Avery Johnson thought very little of MarShon Brooks' defense.
Brooks, the Brooklyn Nets’ second-year swingman, desperately wanted to prove his coach wrong, but ever since training camp when he battled injuries, it seemed Brooks was in Johnson’s doghouse.
Many nights, Brooks, just 23 and a tantalizing talent with a ton of potential, found himself out of the rotation and stapled to the bench, his playing time sporadic at best. And when he did get on the court, it only took one turnover or defensive miscue for Johnson to pull him.
“It was frustrating, especially early when I started getting DNPs,” Brooks said. “It was frustrating, but we were winning ... and I haven’t been part of a winning team since my sophomore year in college (at Providence), and going back to high school. But obviously, I wanted a larger role. Then we started losing and I wasn’t playing, and that’s when it really started bothering me.”
On Thursday, Brooks woke up at noon to text messages and tweets that surprised him.
Johnson, the same coach who ripped him in practices and games for not playing enough defense, had been fired following the team’s 14-14 start.
“It’s exciting in a way, to have the opportunity to start over,” Brooks said after scoring nine points in 20 minutes in the Nets’ 97-81 victory over the Charlotte Bobcats on Friday night, making a winner out of interim head coach P.J. Carlesimo in his debut.
“For whatever reason, me and Avery didn’t really mesh too well. He wasn’t playing me that much, but he taught me a lot, and I’m just going to take (what I learned) to P.J.”
Before Friday night’s game, Carlesimo brought Brooks, who averaged 12.6 points in 29.4 minutes in 56 games in 2011-12, to the side and told him he wanted him to be “a little bit more active on the defensive end and just be aggressive on the offensive end.”
Brooks did just that, also finishing with three rebounds, two assists, a block and a steal.
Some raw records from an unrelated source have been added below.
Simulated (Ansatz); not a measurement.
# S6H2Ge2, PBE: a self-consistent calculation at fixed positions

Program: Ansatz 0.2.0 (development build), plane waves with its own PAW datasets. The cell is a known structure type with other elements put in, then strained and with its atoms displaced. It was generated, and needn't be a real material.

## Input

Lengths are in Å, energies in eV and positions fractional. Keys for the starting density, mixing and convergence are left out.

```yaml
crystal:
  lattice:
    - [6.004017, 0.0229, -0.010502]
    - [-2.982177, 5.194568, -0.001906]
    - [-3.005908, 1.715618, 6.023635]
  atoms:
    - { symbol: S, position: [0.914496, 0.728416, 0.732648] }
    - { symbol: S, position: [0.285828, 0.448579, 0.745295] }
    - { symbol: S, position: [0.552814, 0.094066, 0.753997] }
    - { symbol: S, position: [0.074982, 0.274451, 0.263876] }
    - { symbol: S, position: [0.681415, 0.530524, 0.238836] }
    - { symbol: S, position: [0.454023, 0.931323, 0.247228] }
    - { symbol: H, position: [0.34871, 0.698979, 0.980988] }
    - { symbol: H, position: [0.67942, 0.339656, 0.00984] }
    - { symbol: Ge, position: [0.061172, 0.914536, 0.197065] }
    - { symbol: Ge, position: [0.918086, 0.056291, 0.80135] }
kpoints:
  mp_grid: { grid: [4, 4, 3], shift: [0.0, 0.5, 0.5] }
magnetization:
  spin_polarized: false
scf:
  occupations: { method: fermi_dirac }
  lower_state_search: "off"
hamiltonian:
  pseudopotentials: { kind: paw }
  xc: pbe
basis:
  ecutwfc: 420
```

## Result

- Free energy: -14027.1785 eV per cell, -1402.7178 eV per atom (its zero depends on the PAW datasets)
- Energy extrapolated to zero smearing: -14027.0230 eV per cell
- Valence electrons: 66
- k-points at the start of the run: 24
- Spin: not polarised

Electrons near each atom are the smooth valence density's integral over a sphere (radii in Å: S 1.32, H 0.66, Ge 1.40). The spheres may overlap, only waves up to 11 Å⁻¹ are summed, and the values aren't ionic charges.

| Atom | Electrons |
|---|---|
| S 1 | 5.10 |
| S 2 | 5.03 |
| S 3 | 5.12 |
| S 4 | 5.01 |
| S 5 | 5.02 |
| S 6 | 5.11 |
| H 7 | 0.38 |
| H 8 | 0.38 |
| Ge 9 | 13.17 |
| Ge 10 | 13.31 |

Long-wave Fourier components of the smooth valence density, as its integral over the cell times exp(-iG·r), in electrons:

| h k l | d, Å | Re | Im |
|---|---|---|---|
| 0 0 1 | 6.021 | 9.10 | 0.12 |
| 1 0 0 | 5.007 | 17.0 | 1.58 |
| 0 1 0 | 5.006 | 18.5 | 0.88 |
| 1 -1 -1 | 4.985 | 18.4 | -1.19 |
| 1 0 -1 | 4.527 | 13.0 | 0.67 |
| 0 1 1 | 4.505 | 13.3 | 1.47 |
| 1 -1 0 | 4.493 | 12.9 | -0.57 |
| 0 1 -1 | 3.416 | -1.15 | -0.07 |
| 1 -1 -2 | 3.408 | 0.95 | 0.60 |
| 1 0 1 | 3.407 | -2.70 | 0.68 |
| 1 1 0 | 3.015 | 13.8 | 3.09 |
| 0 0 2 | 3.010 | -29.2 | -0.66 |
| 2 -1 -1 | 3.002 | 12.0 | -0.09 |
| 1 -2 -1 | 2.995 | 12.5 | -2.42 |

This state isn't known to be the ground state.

Still, he was rusty -- finishing 3-for-8 from the field, 3-for-6 from the free-throw stripe -- and, as he made abundantly clear, he isn’t in gameshape yet.
“Hell no!” Brooks replied. “I haven’t played basketball in a month. Everything’s faster, and that’s not my game. I like to play at my own pace.”
As for his role going forward, Brooks said, “I’m not even sure, honestly. When I get my opportunity, I’m just going to try and play well.
“If it was up to me, I’d play all 48 (minutes).”